Baker Electric Torpedoes

 

Between 1902-03 Walter Baker built three streamlined electric racing cars called “Torpedoes.” These near forgotten electrics should be remembered for four good reasons:

  1. They allowed Walter Baker to become the first man in history to break the 100-mph barrier in a motorcar;
  2. the Torpedoes’ bodies were remarkably streamlined, decades ahead of anything similar;
  3. because Walter Baker regularly crashed his cars, none of his speed marks went into the record books. Even in his own day, he became known as “Bad Luck Baker;” and
  4. What probably saved his life in all those crashes were plain, simple shoulder harnesses, an idea again much too modern for the times.

At the beginning of the 20th century, electric cars held the world land speed record (WLSR). Two electrics in particular kept re-upping the international mark: the French-built Jeantaud and the Belgian Jenatzy. Until 1902, electrics remained considerably faster than piston-engined cars.

Baker war tall and wiry, with a jaunty mustache. He wore tinted goggles when racing. In 1901 Walter decided to go after the WLSR for electric vehicles. He believed that speed would mitigate the common (and correct) perception that electric cars lacked endurance. So he took $10,000 of his own money (roughly $257,000 today) and began to lay out an electric racer. But unlike other builders, Baker recognized the value of aerodynamics. He also figured that a sleek, fast racer would impress the American buying public.
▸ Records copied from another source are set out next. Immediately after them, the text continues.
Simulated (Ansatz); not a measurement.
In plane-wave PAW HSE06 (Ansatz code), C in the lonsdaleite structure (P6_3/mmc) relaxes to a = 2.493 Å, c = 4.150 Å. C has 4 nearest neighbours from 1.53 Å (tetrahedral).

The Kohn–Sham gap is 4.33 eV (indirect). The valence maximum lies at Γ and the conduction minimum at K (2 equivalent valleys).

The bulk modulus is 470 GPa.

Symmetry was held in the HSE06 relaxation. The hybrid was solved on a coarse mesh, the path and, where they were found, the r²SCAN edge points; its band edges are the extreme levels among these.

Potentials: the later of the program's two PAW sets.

The Torpedo’s driver and passenger sat in tandem on webbed, hammock-like seats, strapped in with four-inch canvas shoulder harnesses. Their heads poked up into an isinglass bubble surrounded by a cork crashpad. Baker mounted 11 batteries plus a 14-horsepower Elwell-Parker electric motor behind the seats and ran double chains to the rear axle.

Driver and brakeman sat in tandem in original Torpedo. Both wore shoulder harnesses. Batteries and 14-bhp electric motor stood in rear.